02/10/2025 | News

A new Joint Research Centre report explains, in practical terms, how Europe can update structural design standards so buildings and infrastructure stay safe and functional in a changing climate.
By Steinbeis Europa Zentrum
When the climate changes, “normal conditions” no longer exist
Across Europe, the built environment is increasingly exposed to climate-related hazards that can affect both structural safety and everyday functionality. The European Commission’s Joint Research Centre (JRC) has now published a technical report that tackles a question many cities and engineers are grappling with: how do we make sure design rules reflect tomorrow’s climate, not yesterday’s?
The report, published on 26 September 2025, is titled Climate change adaptation for the built environment: developments and needs for structural design standards (JRC143275) and it focuses on what needs to evolve in structural standards and the Eurocodes so climate adaptation becomes a consistent part of everyday practice.
This JRC report looks at how climate-related hazards influence the built environment and then translates that into what standards need to do differently, from the data they rely on to the methods used to set design values.
A central theme is the need to move from “we know the risk is growing” to “here is how design parameters should be updated.” That includes better ways to create and update “climatic action maps,” the technical maps that provide design values used in structural engineering for climatic actions such as temperature effects and snow loads.
Why harmonised climate data matters more than most people think
One of the biggest barriers to climate-smart design is not a lack of climate science, but the difficulty of using it consistently. The report therefore puts strong emphasis on harmonising climate data and defining protocols that make future mapping comparable across countries and over time.

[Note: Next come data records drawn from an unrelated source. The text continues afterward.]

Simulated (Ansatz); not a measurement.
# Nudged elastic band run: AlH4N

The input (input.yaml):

It explicitly discusses climate change scenarios, uncertainties in climate projections, and the role of post-processing techniques such as bias adjustment. The message is not that uncertainty prevents action, but that standards need shared methods for handling it so updates are robust and transparent.
To keep the report grounded, the JRC includes case studies and applications that show how climate information can become design-relevant guidance. The table of contents points to examples on climate change impacts on corrosion risks in reinforced concrete building stock, as well as work on developing snow-load and thermal action maps in selected EU countries such as Portugal, Germany and Italy. These examples matter because they demonstrate the “translation step” that is often missing: moving from climate datasets and projections to the parameters that engineers, asset owners and authorities can actually apply in assessment, retrofit, and new design.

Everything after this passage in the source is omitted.